Posted by Chris Newell on , last updated
There are so many programmes to choose from these days it can be hard to decide what to watch. Personalised recommender systems can help but usually require knowledge of your previous viewing history or preferences. Unfortunately, some users may be new to our services, may not log-in or may not want their viewing history to be tracked. For these reasons we have been exploring the concept of a "standalone recommender" that does not depend on historical viewing records.
In this first experiment we have created a standalone recommender prototype called Sibyl which uses a novel drag and drop interface. This provides a fast and easy way for the user to express their viewing preferences by dragging programmes into “Like” or “Dislike” boxes. The user can also influence the recommender by dragging individual programmes out of the recommendations into the same boxes.
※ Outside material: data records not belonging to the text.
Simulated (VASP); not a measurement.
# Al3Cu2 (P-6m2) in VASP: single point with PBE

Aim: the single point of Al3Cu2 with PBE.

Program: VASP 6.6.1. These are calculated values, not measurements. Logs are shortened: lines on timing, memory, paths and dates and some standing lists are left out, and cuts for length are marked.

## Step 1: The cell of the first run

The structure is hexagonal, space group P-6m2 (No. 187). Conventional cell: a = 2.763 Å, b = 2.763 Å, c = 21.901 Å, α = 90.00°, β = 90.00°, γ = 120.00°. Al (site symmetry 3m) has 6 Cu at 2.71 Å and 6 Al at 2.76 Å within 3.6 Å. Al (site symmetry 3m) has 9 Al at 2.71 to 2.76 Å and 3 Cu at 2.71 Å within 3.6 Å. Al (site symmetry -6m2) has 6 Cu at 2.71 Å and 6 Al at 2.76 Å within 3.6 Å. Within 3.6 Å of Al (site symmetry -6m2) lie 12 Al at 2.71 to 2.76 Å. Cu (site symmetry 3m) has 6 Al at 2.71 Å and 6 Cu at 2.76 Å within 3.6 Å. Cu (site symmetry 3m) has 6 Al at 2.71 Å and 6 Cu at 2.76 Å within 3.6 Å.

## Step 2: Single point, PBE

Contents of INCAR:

Because of the highly interactive nature of the interface we have chosen to use our client-side recommender rather than a server-based system. This makes the interface very responsive and also helps to maintain privacy as the user’s “Like” and “Dislike” choices are never sent to our servers. The K-Nearest Neighbor model used by the recommender is based on metadata available from BBC Programmes and is built at regular intervals on the server using the Java version of the MyMediaLite Recommender System Library.
In future experiments we hope to explore the benefits of storing the user’s viewing history or preferences locally within the browser to help improve the recommendations.